All of lore.kernel.org
 help / color / mirror / Atom feed
From: Hugh Dickins <hughd@google.com>
To: Linus Torvalds <torvalds@linux-foundation.org>
Cc: Hugh Dickins <hughd@google.com>, Jan Kara <jack@suse.cz>,
	syzbot <syzbot+3622cea378100f45d59f@syzkaller.appspotmail.com>,
	Andreas Dilger <adilger.kernel@dilger.ca>,
	Ext4 Developers List <linux-ext4@vger.kernel.org>,
	Linux Kernel Mailing List <linux-kernel@vger.kernel.org>,
	syzkaller-bugs <syzkaller-bugs@googlegroups.com>,
	Theodore Ts'o <tytso@mit.edu>, Linux-MM <linux-mm@kvack.org>,
	Oleg Nesterov <oleg@redhat.com>,
	Andrew Morton <akpm@linux-foundation.org>,
	"Kirill A. Shutemov" <kirill@shutemov.name>,
	Nicholas Piggin <npiggin@gmail.com>,
	Alex Shi <alex.shi@linux.alibaba.com>, Qian Cai <cai@lca.pw>,
	Christoph Hellwig <hch@infradead.org>,
	"Darrick J. Wong" <darrick.wong@oracle.com>,
	Matthew Wilcox <willy@infradead.org>,
	William Kucharski <william.kucharski@oracle.com>,
	Jens Axboe <axboe@kernel.dk>,
	linux-fsdevel <linux-fsdevel@vger.kernel.org>,
	linux-xfs <linux-xfs@vger.kernel.org>
Subject: Re: kernel BUG at fs/ext4/inode.c:LINE!

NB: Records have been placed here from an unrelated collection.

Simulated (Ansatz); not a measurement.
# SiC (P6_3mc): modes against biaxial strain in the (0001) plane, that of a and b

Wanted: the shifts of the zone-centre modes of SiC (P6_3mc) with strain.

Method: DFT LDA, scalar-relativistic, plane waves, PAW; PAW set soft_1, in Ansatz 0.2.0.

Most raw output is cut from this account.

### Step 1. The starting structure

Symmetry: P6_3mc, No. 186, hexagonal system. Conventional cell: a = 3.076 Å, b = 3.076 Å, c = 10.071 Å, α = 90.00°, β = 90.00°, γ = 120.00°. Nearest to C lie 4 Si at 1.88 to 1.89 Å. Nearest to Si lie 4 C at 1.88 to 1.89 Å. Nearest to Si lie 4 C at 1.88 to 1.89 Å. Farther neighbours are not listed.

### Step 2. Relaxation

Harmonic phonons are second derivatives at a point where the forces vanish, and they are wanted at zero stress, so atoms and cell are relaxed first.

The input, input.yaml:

Date: Mon, 23 Nov 2020 22:34:12 -0800 (PST)	[thread overview]
Message-ID: <alpine.LSU.2.11.2011232209540.5235@eggly.anvils> (raw)
In-Reply-To: <CAHk-=whYO5v09E8oHoYQDn7qqV0hBu713AjF+zxJ9DCr1+WOtQ@mail.gmail.com>

On Mon, 23 Nov 2020, Linus Torvalds wrote:
> On Mon, Nov 23, 2020 at 8:07 PM Hugh Dickins <hughd@google.com> wrote:
> >
> > The problem is that PageWriteback is not accompanied by a page reference
> > (as the NOTE at the end of test_clear_page_writeback() acknowledges): as
> > soon as TestClearPageWriteback has been done, that page could be removed
> > from page cache, freed, and reused for something else by the time that
> > wake_up_page() is reached.
> 
> Ugh.
> 
> Would it be possible to instead just make PageWriteback take the ref?
> 
> I don't hate your patch per se, but looking at that long explanation,
> and looking at the gyrations end_page_writeback() does, I go "why
> don't we do that?"
> 
> IOW, why couldn't we just make the __test_set_page_writeback()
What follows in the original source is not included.